Tailoring the message: how preachers adapt to different audiences

Tailoring the message: how preachers adapt to different audiences February 20, 2012

From Abilene, KS comes this intriguing look at how preachers of various denominations — including Catholic — sometimes adjust their sermons, depending on the congregation:

For churches with more than one Sunday worship service, the sermon doesn’t change much from one service to the next.

While the basic message stays the same, there are subtle changes in the sermon and its delivery to fit the different audiences that each service attracts, several local pastors said.

“The sermon is the same at each service, but it isn’t,” said the Rev. Clyde Kieschnick, pastor of Zion Lutheran Church, who preaches three times on Sunday mornings.

“You have a different audience at 8:15 than you do at 9:30 or 11:15, and you develop a feel for the differences,” he said. “The message or the sermon is the same, but the delivery is different.”

At Zion’s 8:15 a.m. service, the audience is older, more traditional, conservative Lutherans, Kieschnick said, and he delivers the sermon from the pulpit.

At the 9:30 a.m. blended service and at the 11:15 a.m. praise service, Kieschnick said, “I’m all over the place, up and down the aisle. It’s more engaging, more intimate. I have a lot more freedom.”

The two later sermons have more illustrations and stories, he said.

“By the time I get to the third service, I’m much more confident, my delivery is much more confident,” Kieschnick said.

“I want everyone to take something away from Sunday morning and apply it to the coming week,” he said.

The Rev. Stan Allcorn, senior pastor at Pioneer Drive Baptist Church, said he adapts his sermon to the audience. When he came to Pioneer Drive Baptist 13 years ago, the church had three services, but recently switched to two main services.

At the early service, it was primarily senior adults, he said. So he would vary the illustrations a little such as saying grandchildren instead of children so the older listeners could relate better.

Monsignor Fred Nawarskas of Holy Family Catholic Church said the Saturday evening mass is generally a slightly older crowd than those who attend one of the three Sunday masses.

Nawarskas records his homily every Saturday and then listens and analyzes it to see how he can make it better Sunday. There might be a point that he tries to explain better or a portion where he is speaking too quickly and he makes adjustments for the Sunday masses.

At times, people give him feedback after mass, and he might make an adjustment for the next mass to make a point clearer, he said.

“I like to hear from them even if they disagree,” he said.

He gives the same homily at the 5:30 p.m. Saturday mass that he gives at 9 a.m., 10:30 and noon masses on Sunday.
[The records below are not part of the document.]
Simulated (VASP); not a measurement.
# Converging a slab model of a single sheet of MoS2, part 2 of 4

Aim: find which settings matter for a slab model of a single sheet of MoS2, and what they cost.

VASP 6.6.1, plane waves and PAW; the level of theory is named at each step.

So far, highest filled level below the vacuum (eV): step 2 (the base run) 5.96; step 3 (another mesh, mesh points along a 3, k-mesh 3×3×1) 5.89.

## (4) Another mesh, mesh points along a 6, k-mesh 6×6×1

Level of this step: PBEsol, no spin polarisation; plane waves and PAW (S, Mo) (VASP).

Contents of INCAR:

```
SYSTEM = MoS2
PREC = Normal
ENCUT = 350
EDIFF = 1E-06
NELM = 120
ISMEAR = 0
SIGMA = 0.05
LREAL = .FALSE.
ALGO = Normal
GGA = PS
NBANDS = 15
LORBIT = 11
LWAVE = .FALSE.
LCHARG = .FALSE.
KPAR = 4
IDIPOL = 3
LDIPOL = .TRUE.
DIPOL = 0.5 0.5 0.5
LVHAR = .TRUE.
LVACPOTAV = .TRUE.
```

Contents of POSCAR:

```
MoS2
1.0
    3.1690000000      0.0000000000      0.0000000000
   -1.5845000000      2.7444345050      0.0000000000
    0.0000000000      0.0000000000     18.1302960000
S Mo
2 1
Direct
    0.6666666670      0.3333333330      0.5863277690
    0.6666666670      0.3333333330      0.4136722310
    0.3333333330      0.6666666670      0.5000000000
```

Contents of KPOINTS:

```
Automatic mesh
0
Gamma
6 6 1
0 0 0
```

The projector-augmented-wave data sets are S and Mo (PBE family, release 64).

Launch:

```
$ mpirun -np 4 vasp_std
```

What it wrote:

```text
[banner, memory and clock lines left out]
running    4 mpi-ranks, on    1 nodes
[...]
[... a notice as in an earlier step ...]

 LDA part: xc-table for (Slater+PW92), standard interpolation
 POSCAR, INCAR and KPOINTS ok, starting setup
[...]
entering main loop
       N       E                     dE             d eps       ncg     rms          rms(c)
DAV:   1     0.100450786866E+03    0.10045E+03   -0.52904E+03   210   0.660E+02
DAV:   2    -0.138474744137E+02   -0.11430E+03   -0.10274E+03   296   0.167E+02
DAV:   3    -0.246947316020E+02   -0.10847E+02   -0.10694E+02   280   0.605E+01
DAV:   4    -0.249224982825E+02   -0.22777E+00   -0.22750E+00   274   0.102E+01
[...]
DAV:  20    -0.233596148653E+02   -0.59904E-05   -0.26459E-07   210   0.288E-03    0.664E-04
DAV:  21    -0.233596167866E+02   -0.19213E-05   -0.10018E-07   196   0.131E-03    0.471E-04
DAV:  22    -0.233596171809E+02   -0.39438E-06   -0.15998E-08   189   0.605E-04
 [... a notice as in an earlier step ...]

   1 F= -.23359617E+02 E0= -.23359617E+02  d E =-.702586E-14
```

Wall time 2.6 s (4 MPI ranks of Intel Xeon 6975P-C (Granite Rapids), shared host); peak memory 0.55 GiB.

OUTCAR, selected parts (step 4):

Members of some families attend mass at different times, but they all hear the same homily so they can discuss it when they get together, he said.

Read it all.

Speaking for myself: if I’m preaching multiple times on a weekend, I rarely make any significant changes in a homily from one Mass to another.  I’m just not that creative or insightful.  I will periodically change a homily, if I have to preach at a children’s liturgy.  But that’s rare.   On the other hand, I know of one priest at my parish who doesn’t like to repeat himself.  If he has more than one Mass, he tries not to give the same homily twice.